Adjective-Object / first-order-motion-tk

MIT License
1 stars 1 forks source link

CUDA output should not be copied to the CPU and back for display #16

Open Adjective-Object opened 3 years ago

Adjective-Object commented 3 years ago

The bulk of time in the worker process is spent blocking on GPU synchronization when reading the output of the neural network back to the CPU so it can be copied into shared memory.

Rather than copying the image data onto the CPU, then copying it into shared memory, then copying it again into an image, then copying it back to the GPU for display, we should keep the image data on the GPU the entire time.

Adjective-Object commented 3 years ago

Since the bulk of time is spent in synchronize() right now, It's unclear how much of that is in copying to the CPU versus just waiting for the network to complete. It's unclear how much real savings this will be able to net.

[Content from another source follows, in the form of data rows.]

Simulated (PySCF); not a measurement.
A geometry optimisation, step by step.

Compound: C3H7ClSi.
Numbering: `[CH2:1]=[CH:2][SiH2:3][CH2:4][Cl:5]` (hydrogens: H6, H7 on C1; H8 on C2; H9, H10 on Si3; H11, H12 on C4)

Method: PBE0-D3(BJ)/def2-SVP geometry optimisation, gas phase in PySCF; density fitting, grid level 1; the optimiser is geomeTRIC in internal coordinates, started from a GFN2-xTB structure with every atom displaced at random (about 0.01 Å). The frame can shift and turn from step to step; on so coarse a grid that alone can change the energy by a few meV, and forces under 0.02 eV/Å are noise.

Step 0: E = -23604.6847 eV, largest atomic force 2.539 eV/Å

I think part of looking more closely at how we're using the GPU might mean getting rid of the multiple worker processes and managing multiple jobs on the same worker. I think That should also reduce the CUDA memory required to keep the model loaded in torch, since we'll be able to load one copy of the model and run multiple runs in parallel against it?

Adjective-Object commented 3 years ago

https://developer.nvidia.com/blog/gpu-pro-tip-cuda-7-streams-simplify-concurrency/

Adjective-Object commented 3 years ago

see: https://github.com/pytorch/pytorch/issues/48279

There are some catches to getting streamed execution in pytorch it seems.